Wendell Berry characterises two opposing perspectives on Nature: that of the group which sees no inherent conflict between the good of Nature and the good of humanity, on the one hand, and that of the group which sees the good of Nature as being in direct conflict with the good of humanity. His detailed response to this is one I laid out earlier (I’ll repeat his points in brief below, because they bear repetition:
1. We are tiny in relation to the wilderness in which we live.
2. This wilderness is the universe. We depend on it, yet it will kill us at some point.
3. We cannot solve the ‘problem’ of our endangered state. It does not have a solution.
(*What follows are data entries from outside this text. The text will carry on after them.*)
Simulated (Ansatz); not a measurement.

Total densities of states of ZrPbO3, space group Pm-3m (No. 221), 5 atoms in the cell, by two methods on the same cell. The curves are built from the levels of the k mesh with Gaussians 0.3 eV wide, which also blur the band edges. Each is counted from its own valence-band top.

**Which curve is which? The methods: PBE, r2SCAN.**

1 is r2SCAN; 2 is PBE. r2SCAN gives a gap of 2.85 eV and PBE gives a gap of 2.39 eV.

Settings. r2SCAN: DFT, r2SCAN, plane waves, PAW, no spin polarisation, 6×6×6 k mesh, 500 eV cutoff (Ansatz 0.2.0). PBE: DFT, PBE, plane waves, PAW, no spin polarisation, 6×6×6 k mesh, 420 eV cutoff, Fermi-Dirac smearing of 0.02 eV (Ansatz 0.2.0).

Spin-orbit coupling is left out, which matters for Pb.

4. But we can live in harmony, more or less, with our native wilderness. We cannot achieve this harmony simply or easily but it can become, indeed it is, our life’s work
5. It is not possible for humans to intend their own good specifically or exclusively: we cannot intend our own good, in the long run, without intending the good of the place
6. ‘To use or not to use nature is not a choice that is available to us; we can live only at the expense of other lives. Our choice has rather to do with how and how much to use. This is not a choice that can be decided satisfactorily in principle or in theory; it is a choice intransigently practical. That is, it must be worked out in local practice because, by necessity, the practice will vary somewhat from one locality to another. There is, thus, no practical way that we can intend the good of the world. Practice can only be local’.
7. ‘If there is no escape from the human use of nature, then human good cannot be simply synonymous with natural good.’ )
We cannot help but use nature. But if the reflective biofeedback mechanisms, the reflections on the energetic flows within which we exist, alter our perspective and even create a realm for possibilities to open, we can help but exploit it. We can use our natural extravagance to imagine ways of living that allow us to protect natural biodiversity by investigating the impact of our activities and the culminative impact of the activities of our communities, businesses institutions and even cultural paradigms. This can determine how we can best effect a balanced consideration of interests.
What I am attempting to articulate here is a position which is beyond both ‘humans as natural’ and ‘humans as artificers’, a position which recognises that our understanding of Nature, and more broadly, of ‘the environment’, is culturally-shaped (but that many interpretations of cultural imperatives exist within every society). This means that, to the degree that we can reflect on culture, we can also reflect on Nature and our relationship to it. Humans are artificial to the extent that they are acculturated, and they are free to question that acculturation to the extent that the culture allows for self-critical reflection. The act of reflective questioning is itself an act of freedom that requires exploration if it is to take full advantage of the extravagance that is our species’ key characteristic.
Ernest Partridge, on the other hand, along with any other philosopher who has considered the point carefully, justifies Paul Taylor’s division. While in one sense it is perfectly legitimate to make the logical claim that humans come within the sphere of the natural, from the point of view of examining our relationship with the rest of the natural world, it makes perfect rational sense to talk of natural in opposition to, ‘of human origin’. In the same way that it is possible to talk of psychological egoism, says Partridge, as a theory which claims that all human action is selfishly motivated, and yet to question the impoverishment that such a theory imposes upon any understanding of how humans act (since it reduces Gandhi’s response to the human situation to the same status as Attilla the Hun). A discussion of the human as a subset which is nevertheless separable from the natural is a perfectly legitimate way of enriching any understanding of how the two spheres interact, or fit together. (I will talk about the reductionism of egotism in a later post).